When choosing a Transport Management System (TMS) for land transport, can you leave out the topic of automated route optimisation, as this function is offered in every TMS solution anyway? Not at all. The differences between the individual solutions are considerable and have a significant influence on the ROI of your investment. If this is important to you, you should read on!

Bild: iStockphoto

Why are the differences so significant?

The use of the term “automation” does not allow any conclusions to be drawn about the degree of automation and thus the added value achieved. For example, it is quite correct for a provider to talk about automated route optimisation when automatically combining orders from a postcode area. However, the benefits and cost savings are fundamentally different from the split-second distribution of the entire order pool to a vehicle pool calculated by algorithms.

The challenge for buyers and decision-makers is therefore to know their own – future-oriented – needs and to recognise the required functionality in the TMS solutions on offer.

Types of automation

In order to illustrate the differences in quality of automation types, you will find below a rough description of the automations commonly used today – with references to important quality features. This list does not claim to be complete. TMS solutions usually use a combination of different types of optimisation.

Automated assignments to delivery areas (via postcode or polygon)

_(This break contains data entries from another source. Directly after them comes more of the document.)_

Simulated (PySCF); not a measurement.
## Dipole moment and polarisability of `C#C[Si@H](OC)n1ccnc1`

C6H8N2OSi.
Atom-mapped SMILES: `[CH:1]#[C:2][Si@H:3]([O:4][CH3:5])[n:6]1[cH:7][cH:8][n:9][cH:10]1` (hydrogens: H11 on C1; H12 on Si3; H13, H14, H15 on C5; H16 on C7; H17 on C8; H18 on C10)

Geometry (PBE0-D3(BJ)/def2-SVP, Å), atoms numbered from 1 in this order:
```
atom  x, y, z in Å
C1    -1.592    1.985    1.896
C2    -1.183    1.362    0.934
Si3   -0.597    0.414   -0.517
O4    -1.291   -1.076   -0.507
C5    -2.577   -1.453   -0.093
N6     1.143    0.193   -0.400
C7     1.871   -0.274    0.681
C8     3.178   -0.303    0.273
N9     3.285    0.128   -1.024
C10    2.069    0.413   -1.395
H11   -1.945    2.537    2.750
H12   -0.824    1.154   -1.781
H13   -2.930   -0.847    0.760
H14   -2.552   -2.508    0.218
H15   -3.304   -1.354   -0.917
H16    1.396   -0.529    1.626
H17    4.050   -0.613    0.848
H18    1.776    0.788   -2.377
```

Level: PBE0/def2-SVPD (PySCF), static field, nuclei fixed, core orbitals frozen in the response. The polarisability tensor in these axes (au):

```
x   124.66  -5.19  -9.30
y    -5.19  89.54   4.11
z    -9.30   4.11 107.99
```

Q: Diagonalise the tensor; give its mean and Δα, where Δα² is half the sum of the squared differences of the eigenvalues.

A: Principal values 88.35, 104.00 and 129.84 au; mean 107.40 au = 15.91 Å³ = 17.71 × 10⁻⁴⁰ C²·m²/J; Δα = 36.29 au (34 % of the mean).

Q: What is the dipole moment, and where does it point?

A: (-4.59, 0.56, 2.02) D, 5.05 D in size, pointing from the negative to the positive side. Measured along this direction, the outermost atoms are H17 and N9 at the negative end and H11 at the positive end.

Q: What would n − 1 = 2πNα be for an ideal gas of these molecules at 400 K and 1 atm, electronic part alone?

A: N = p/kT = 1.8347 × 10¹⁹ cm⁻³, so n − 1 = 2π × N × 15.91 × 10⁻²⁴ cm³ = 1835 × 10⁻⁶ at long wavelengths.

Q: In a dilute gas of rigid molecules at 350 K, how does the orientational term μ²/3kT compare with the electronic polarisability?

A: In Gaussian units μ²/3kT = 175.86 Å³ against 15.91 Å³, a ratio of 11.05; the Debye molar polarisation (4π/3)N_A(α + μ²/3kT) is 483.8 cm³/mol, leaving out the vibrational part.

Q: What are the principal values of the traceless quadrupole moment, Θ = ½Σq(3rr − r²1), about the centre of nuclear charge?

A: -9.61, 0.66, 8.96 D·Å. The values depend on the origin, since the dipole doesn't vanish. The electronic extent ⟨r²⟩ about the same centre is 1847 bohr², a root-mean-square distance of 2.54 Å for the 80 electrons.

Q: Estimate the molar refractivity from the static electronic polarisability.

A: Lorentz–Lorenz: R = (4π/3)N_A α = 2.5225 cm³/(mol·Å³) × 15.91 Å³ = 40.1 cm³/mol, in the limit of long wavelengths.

This includes simple assignments such as grouping orders into geographical delivery areas. These can be postcode-based areas or “painted” polygon-based regions. In the case of postcode-based areas, an assignment to a delivery area is made on the basis of the first digits of the postcode. In the case of polygon-based regions, a simple mathematical formula is used to check in which region the address is located and then it is assigned accordingly.

As a rule, there are no qualitative differences in the automation via the postcode, since the assignment can be done with a few database commands. However, if geocoding (conversion of an address into a format that can be used by computers; geocoordinate) of the address is carried out in the assignment, strong quality differences are possible.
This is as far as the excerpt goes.